The decision to rewrite Obama-era guidelines on sexual assault is not surprising from the Education secretary who gave equal time to survivors and a rape denial group

Education Secretary Betsy DeVos, who gave equal time to survivors of sexual assault and to men's rights activists and a rape denial group in meetings about Title IX and President Barack Obama-era guidelines that pushed colleges and universities to crack down on campus sexual assault, announced Thursday that those protections would be rewritten or rescinded under the Trump administration, according to The New York Times.

"Through intimidation and coercion, the failed system has clearly pushed schools to overreach," DeVos said in a speech at George Mason University in Arlington, Va. "With the heavy hand of Washington tipping the balance of her scale, the sad reality is that Lady Justice is not blind on campuses today."

It's not shocking that DeVos and the Trump administration opted to do away with the guidelines addressing sexual assault her meeting about the subject included not only assault survivors but the fringe men's rights groups the National Coalition for Men, which describes itselt as a "nonprofit educational organization that raises awareness about the ways sex discrimination affects men and boys," and the rape denial group Stop Abusive and Violent Environments, which includes sections on "rape hoax" and "rape culture hysteria" on its website.

While DeVos failed to provide details of what would replace the Obama-era guidelines, she did indicate that the administration believes that efforts to curb sexual assault had begun to infringe upon students' rights -- those students being the accused, not the victims.

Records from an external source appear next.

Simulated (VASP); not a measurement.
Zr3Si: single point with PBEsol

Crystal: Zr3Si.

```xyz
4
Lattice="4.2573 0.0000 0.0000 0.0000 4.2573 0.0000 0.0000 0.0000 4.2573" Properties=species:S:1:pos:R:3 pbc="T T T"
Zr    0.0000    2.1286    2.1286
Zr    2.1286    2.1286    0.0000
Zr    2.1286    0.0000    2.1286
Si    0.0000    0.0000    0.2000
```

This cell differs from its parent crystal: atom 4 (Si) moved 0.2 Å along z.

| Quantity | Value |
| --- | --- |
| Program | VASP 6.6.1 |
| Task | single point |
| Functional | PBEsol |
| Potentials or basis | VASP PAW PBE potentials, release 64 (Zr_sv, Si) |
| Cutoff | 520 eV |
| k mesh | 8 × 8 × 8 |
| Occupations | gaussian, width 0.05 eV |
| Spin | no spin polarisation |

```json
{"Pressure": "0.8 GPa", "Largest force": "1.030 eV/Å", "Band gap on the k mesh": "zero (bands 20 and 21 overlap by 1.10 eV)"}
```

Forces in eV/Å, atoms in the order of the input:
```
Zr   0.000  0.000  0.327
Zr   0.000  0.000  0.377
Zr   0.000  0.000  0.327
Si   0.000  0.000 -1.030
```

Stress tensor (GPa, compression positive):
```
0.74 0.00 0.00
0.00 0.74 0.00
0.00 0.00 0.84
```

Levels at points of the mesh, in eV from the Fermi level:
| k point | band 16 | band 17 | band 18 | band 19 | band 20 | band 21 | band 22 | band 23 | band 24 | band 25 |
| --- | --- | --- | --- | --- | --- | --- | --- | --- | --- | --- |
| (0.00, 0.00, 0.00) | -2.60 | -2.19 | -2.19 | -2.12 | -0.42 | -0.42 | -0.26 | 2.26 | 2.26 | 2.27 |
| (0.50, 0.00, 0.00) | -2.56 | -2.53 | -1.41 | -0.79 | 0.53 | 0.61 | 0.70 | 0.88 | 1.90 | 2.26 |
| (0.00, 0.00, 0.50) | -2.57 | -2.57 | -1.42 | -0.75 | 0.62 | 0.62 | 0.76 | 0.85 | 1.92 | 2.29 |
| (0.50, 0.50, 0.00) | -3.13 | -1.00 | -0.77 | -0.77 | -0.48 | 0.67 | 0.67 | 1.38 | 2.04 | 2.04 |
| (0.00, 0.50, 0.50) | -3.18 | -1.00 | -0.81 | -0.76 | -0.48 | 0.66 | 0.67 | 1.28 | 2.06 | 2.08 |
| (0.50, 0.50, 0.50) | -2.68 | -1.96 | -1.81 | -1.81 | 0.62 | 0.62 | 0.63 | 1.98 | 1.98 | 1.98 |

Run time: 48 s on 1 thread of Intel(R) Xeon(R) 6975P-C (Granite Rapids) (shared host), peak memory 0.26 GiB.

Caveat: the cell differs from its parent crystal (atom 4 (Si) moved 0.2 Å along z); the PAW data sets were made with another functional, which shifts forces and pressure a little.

Reaction to DeVos announcement has been fast and furious from women's rights and LGBT rights groups that are concerned about the removal of the guidelines leaving certain marginalized groups even more vulnerable.

"The Secretary's actions are particularly alarming for LGBTQ students: bisexual women are almost twice as likely to experience intimate partner violence than heterosexual women, and are more than twice as likely to experience intimate partner sexual assault," the National LGBTQ Task Force's director of advocacy and action, Stacey Long Simmons, said in a statement. "Nearly half (47%) of transgender people experience sexual violence at some point in their lifetimes. On campus, LGBTQ students and students of color are at least twice as likely to be sexually assaulted or harassed, compared to their non-LGBTQ and white colleagues, and may face discrimination or harassment when reporting those crimes. Students with disabilities are among the most impacted, yet reports by students with disabilities are often ignored."

In her speech announcing the upcoming removal of the current guidelines, DeVos attempted to assure survivors that she and the administration were there for them, although the action of having given time to a rape denial group in preparation for Thursday's decision would indicate otherwise. "One rape is one too many. "One assault is one too many. One aggressive act of harassment is one too many," said DeVos, a woman whose boss Donald Trump has admitted, "I grab them [women] by the pussy" without consent.

Still, DeVos devoted much of her speech to defending those accused of rape and sexual assault, referring to campus sexual misconduct hearings as "kangaroo courts" that force school administrators to act as "judge and jury," according to the Times. The argument against the Obama-era guidelines has been that it's unfair of colleges and universities to use a lower standard of proof than that used by courts in determining guilt in sexual assault cases because the process can stigmatize the accused and follow them into their careers and futures.

But groups like the National Women's Law Center have asserted that a lower standard of proof is exactly what colleges need to stem assault on campus, as they don't have the investigative and subpoena powers of the police, the Times reports.

"It [removing the guidelines] will discourage schools from taking steps to comply with the law -- just at the moment when they are finally working to get it right," said Fatima Goss Graves, president and CEO of the National Women's Law Center. "And it sends a frightening message to all students: Your government does not have your back if your rights are violated."